Observing that Gujarat remains an important state for its investment, the United States today said it would continue to engage with the Indian state across a broad range of issues including trade, investment, university linkages and people-to-people exchanges.
However, it refrained from making any comment on the just concluded Assembly elections in the state, terming it as a domestic Indian politics, and also on the issue of visa to Narendra Modi, the Gujarat Chief Minister, saying there has been no change on its policy in this regard.
"Gujarat remains an important state for American investment, and has shown itself to be a very welcoming
environment where American businesses flourish," a State Department spokesperson told PTI.
"We continue to promote and encourage investment there, and we continue to engage with Gujarat across a broad range of issues: trade, investment, energy, university linkages, and people-to-people exchanges," the spokesperson said.
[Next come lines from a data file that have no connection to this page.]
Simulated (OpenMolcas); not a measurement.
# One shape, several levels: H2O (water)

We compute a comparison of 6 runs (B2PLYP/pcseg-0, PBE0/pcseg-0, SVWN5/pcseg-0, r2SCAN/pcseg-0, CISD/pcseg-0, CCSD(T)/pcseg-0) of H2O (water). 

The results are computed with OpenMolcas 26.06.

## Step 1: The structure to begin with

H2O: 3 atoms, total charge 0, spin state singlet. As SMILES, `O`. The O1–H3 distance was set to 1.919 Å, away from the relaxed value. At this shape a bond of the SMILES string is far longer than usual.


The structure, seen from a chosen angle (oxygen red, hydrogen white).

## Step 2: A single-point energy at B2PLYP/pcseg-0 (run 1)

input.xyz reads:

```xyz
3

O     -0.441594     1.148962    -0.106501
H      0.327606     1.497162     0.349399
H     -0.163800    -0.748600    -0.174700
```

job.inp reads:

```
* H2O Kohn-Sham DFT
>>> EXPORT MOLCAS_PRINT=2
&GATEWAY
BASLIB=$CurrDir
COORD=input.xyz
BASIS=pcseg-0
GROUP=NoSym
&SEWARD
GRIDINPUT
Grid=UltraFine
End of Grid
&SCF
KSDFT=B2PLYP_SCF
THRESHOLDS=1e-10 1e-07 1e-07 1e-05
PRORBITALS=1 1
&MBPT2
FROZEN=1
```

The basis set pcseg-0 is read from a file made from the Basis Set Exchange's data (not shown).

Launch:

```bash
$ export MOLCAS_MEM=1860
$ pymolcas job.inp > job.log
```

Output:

Describing it as a matter of "domestic Indian politics" the spokesperson refused to entertain any question on the just concluded Assembly elections in Gujarat.
Next month a large American delegation led by US India Business Council (USIBC) is travelling to Ahmedabad to attend the "Vibrant Gujarat" summit. The delegation is likely to meet Gujarat Chief Minister Modi.
Meanwhile, prominent American newspapers reported the results of the Gujarat Assembly elections - which is rarely done by US dailies.
"Modi wins 3rd term as state leader, setting stage for prime ministerial bid" headlined The Washington Post article. The paper said that by this win Modi has bolstered his chances of leading the country's main opposition party into national elections scheduled for 2014.
"Hailed for his pro-business image and for successfully inviting global corporations such as General Motors and Ford to set up large factories in Gujarat, in western India, Modi has delivered impressive economic growth in the state, averaging about 10 per cent a year. He has never faced allegations of corruption, a rarity among Indian politicians," the daily reported.
"Resounding Victory in Indian Vote Nudges Polarizing Figure Closer to a Larger Race," said the headline of the article in The New York Times.
"The polarizing leader of the western state of Gujarat, Narendra Modi, inched closer to becoming the leading political challenger to India's dominant Gandhi family by winning a resounding re-election as chief minister," it said.